Theoretically, a company could be sued if it uses an idea posted on its Facebook wall, emailed to a staff member or submitted in a contest without paying the submitter.
Kylie Krabbe submitted her idea via email to the Council on International Nontheatrical Events’ “5 on 5 for 5” contest in the spring of 2010. Chosen as a finalist, Krabbe gave a five-minute presentation to five development executives, including Discovery Senior Vice President and CINE President Rita Mullin.
Krabbe’s attorney, Devin A. McRae of Early Sullivan Wright Gizer & McRae LLP, said the point of the contest was to win the opportunity to pitch an idea for sale to an industry executive.
“The contest would be completely meaningless if CINE or the CINE-selected industry executive could simply decide to use the idea without paying the contest’s winner,” McRae said. “Everyone involved understood that Ms. Krabbe submitted her idea on the condition of payment for its use and not once was it even remotely suggested that CINE or anyone else had the right to just take it, as they did.”
A spokeswoman for Discovery declined to comment on the allegations.
Wendy Revel, executive director of CINE, said the submission process – which asked contestants to send a one-page proposal via email, including a description of the concept, the length, format, intended audience and an estimated budget – was informal and didn’t include information on how contestants might protect their ideas.
“We have reputable people in the industry who are looking at them and hearing their pitches,” Revel said.

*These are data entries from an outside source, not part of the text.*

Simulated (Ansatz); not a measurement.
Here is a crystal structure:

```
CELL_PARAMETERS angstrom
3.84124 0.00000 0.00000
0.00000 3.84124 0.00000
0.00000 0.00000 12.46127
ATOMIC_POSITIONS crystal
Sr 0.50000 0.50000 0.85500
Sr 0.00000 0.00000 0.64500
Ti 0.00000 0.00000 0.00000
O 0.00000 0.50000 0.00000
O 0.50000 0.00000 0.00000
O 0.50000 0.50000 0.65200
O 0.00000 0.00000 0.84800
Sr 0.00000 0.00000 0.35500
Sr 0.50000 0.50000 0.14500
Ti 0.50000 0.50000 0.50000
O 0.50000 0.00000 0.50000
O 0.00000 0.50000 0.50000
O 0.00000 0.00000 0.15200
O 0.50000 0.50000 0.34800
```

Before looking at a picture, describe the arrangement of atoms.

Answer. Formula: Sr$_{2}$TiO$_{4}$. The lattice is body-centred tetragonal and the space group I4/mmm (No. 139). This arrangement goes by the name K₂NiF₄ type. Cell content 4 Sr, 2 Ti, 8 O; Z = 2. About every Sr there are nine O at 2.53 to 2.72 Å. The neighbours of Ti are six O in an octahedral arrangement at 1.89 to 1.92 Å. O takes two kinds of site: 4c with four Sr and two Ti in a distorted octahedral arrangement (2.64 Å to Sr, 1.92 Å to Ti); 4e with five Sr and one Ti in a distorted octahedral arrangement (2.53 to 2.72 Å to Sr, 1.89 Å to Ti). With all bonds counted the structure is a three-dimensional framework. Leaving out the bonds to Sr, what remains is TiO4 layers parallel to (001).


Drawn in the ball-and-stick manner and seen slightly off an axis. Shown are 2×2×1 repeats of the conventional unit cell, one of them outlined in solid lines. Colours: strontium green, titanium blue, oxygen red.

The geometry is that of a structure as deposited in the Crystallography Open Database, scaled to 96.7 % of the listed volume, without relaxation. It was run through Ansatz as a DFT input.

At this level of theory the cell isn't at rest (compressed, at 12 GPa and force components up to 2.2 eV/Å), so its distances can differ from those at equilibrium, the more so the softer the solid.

Dominique R. Shelton, an intellectual property specialist with Edwards Wildman Palmer LLP who is not involved in the case, said the Montz case re-established so- called industry custom and practice in a way that invited more plaintiffs’ implied contract claims and that companies should beware.
“It used to be that unless the plaintiff clearly conditioned disclosure of an idea on payment, the implied-in-fact contract would not be presumed,” Shelton said. “Now, when a company is operating a promotion or receiving ideas, they’re going to want to bake into the submission agreement language that says they do not want industry custom and practices to be infused into the contract. Making that express rather than arguing about it later is probably a good idea.”
Neither side would discuss whether Krabbe to forego the new practice when she formally pitched the Discovery executives, but that will likely come to light as the litigation proceeds.
Glen L. Kulik, an idea theft specialist with Kulik, Gottesman, Mouton & Siegel LLP who is not involved in the case, said that most contests have no implied contracts.
“In submitting the idea, the writer is doing so to get his or her name and reputation known and to win a contest,” Kulik said, “not to sell the idea to the people running the contest.”
But he added that depends on who is running the contest, the contest rules and the prize. In Krabbe’s case, those details will be critical.